A predictable array of monochrome production stills punctuated by portraits of filmmakers adorn the booking programme of the Leisure and Cultural Services Department's Repertory Cinema 2008 showcase.
Most of the portraits are of men who seem to be well past their prime, their solemn expressions framed by white hair. They look like ripe old company executives or benign academics - yet Hiroshi Teshigahara, Yasuzo Masumura, Masahiro Shinoda, Kaneto Shindo, Shohei Imamura and Nagisa Oshima shocked mainstream film audiences during the 1960s.
Their work illustrated vividly the pent-up angst and frustration bubbling beneath the rosy sheen of Japan's post-war economic miracle.
And just like their French peers - and their Hong Kong counterparts, who would emerge in the late 70s - the Japanese New Wave directors did not share a rigid set of aesthetics.
Imamura's accessible stories driven by ribald protagonists, for instance, has little in common with Teshigahara's thoughtful treatises based on existentialist writer Kobo Abe's screenplays. What links this disparate group is their penchant for challenging the conventions of Japan's film industry and the prevailing social norms.

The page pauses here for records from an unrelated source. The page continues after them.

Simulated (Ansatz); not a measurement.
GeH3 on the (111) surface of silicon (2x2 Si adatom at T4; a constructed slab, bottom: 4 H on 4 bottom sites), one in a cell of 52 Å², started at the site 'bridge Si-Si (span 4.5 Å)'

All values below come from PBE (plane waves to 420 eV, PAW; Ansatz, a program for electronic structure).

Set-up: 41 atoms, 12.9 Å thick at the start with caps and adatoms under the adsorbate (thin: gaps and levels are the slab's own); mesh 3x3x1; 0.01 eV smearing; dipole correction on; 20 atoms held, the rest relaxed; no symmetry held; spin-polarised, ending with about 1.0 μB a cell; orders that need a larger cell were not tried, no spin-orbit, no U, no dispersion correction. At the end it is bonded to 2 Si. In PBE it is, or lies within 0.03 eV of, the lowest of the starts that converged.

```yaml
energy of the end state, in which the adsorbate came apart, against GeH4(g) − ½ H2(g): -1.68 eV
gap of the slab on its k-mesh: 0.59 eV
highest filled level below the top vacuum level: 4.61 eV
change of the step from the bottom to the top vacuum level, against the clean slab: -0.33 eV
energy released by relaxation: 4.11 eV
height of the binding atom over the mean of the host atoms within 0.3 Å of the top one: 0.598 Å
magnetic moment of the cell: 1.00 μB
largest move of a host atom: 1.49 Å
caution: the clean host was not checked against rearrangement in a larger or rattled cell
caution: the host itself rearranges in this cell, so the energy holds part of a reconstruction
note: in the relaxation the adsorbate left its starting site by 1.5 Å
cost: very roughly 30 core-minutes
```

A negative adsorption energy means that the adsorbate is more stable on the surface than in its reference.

Most Japanese New Wave filmmakers began their careers working for big studios such as Shochiku, Nikkatsu and Daei. They got their first breaks as assistant directors. Imamura and Shinoda worked on Yasujiro Ozu's productions, Masumura honed his craft with Kenji Mizoguchi and Kon Ichikawa, and Oshima ran errands for Masaki Kobayashi.
It was as independents that they bloomed. Having made his first film, A Street of Love and Hope, for Shochiku, Oshima came to prominence with films he produced for his own Sozosha company (Violence at Noon, Pleasures of the Flesh). After The Dry Lake and Assassination, Shinoda set up Hyogensha, producing Clouds at Sunset and Double Suicide.